Here in Sussex County, at least in the east, we see just freezing rain soaking into minor snowfall and a layer of sleet.

It is weather like this that brings up for us the notion of moving our lives to somewhere like Vermont.

Friday, January 28, 2005

A Bad Idea

The brain trust at The Learning Channel has let Paige Davis go from Trading Spaces (In 'Spaces' Makeover, It's Curtains for Paige (Washington Post; Reg. Req.).

A "new creative direction" towards a host-less version of Trading Spaces. Nope. Sorry. That's probably not going to fly.

They lost Vern, but we came back. They lost Ty, and we came back. I think, though, that Paige has an awful lot of fans who probably won't come back.

Give Ms. Davis (actually Mrs. Mindy Paige Davis Page) credit for class, though. Her farewell statement -- posted both on her web site, above, and the TLC site -- takes the high road.

I have to confess that this was in the news earlier than today. I simply had missed it until I came upon a photo with a caption about the firing on the Washington Post web site this evening. It was one in a series of news photos I was flipping through after having enlarged a photo of a glowering VP Cheney in a bulky parka at a Holocaust memorial event in Europe.

Thursday, January 27, 2005

Looks Like They'll Be More Careful This Time

Molly Murray has two stories in today's News Journal on the issue of dredged-up archeological artifacts. In the main story, Beach work mindful of artifacts, she discusses the various precautions planned by the state and by the US Corps of Engineers as they prepare to dredge sand from the ocean floor to replenish Delaware's Atlantic beaches.

There's also a companion piece, Lewes artifacts may be from 2 sites, which looks at what has been learned from the artifacts that were accidentally dredged-up from the Delaware Bay floor late last year.

As a Lewes resident, and with some interest in history and archeology, I've been watching this story and posting links to coverage of it in the past few months. There's at least one person out there with strong feeling about this issue. He, or she, prefers to remain anonymous in his, or her, comments. And they are fairly strong comments.

I hope my anonymous commenter will take some comfort from the precautions outlined in Molly's longer piece this morning. I believe that the folks running these dredging programs are trying to avoid a repeat of what happened off Lewes Beach and I give them credit for their efforts.

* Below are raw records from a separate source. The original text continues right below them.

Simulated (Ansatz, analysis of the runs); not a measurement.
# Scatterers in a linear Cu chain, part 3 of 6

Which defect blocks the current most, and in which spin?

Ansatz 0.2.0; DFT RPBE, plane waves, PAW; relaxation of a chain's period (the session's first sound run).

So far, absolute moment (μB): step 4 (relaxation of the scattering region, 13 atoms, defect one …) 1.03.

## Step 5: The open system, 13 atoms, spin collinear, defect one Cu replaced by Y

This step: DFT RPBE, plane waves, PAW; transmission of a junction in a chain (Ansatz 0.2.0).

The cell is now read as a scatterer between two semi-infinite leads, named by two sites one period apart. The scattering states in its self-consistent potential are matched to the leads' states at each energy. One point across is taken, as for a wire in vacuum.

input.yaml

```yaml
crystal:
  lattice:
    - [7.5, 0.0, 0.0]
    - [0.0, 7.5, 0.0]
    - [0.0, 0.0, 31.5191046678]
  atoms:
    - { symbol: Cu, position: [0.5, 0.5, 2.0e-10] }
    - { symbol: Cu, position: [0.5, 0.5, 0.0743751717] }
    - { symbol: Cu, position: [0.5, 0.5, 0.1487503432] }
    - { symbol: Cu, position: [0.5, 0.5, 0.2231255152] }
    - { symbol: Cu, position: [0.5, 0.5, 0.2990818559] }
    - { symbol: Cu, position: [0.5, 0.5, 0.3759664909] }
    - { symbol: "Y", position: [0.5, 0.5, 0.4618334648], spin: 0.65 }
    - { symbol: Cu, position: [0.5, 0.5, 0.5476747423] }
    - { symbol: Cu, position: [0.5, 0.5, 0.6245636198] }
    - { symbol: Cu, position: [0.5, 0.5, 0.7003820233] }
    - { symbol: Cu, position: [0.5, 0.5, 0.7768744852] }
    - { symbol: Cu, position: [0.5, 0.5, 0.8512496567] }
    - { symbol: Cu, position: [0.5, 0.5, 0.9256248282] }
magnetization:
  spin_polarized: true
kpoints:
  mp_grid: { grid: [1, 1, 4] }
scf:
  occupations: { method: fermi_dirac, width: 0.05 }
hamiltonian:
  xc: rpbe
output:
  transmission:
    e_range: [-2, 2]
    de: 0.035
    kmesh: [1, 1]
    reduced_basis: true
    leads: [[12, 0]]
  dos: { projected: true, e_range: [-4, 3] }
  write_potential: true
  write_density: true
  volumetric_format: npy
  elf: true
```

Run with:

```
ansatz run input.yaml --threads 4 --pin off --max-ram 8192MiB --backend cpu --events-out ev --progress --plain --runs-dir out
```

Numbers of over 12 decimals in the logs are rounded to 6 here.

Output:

It may be because I am a state employee. It may also be because I worked for several years with some of the DNREC players in this story back in the early 1990s. But I have to say that I am confident that the people at DNREC, and even the feds on this project, are not evil people. They are people, and they are trying to do their jobs, serve the people of the state and protect the environment and the heritage of the state.

Stuff happens. There are always mistakes in life. What would be a problem is if we didn't try to learn from our mistakes and avoid repeating them.

Delaware Route 1, east of Milton, 7:00 a.m., January 26, 2005.

Tuesday, January 25, 2005

I'm Not Sure Why I Noticed This, But...

When you hold a logo pen in your left hand, the logo is upside down. Are we writing-off left-handed folks when we market by pen? Or are southpaws simply used to this sort of thing?

Monday, January 24, 2005

An Icy Day

I had a meeting this afternoon at the Department of Natural Resources and Environmental Control -- DNREC -- where I started my career as a state employee many, many years ago. DNREC's offices are in a converted factory complex and surround a very pleasant courtyard.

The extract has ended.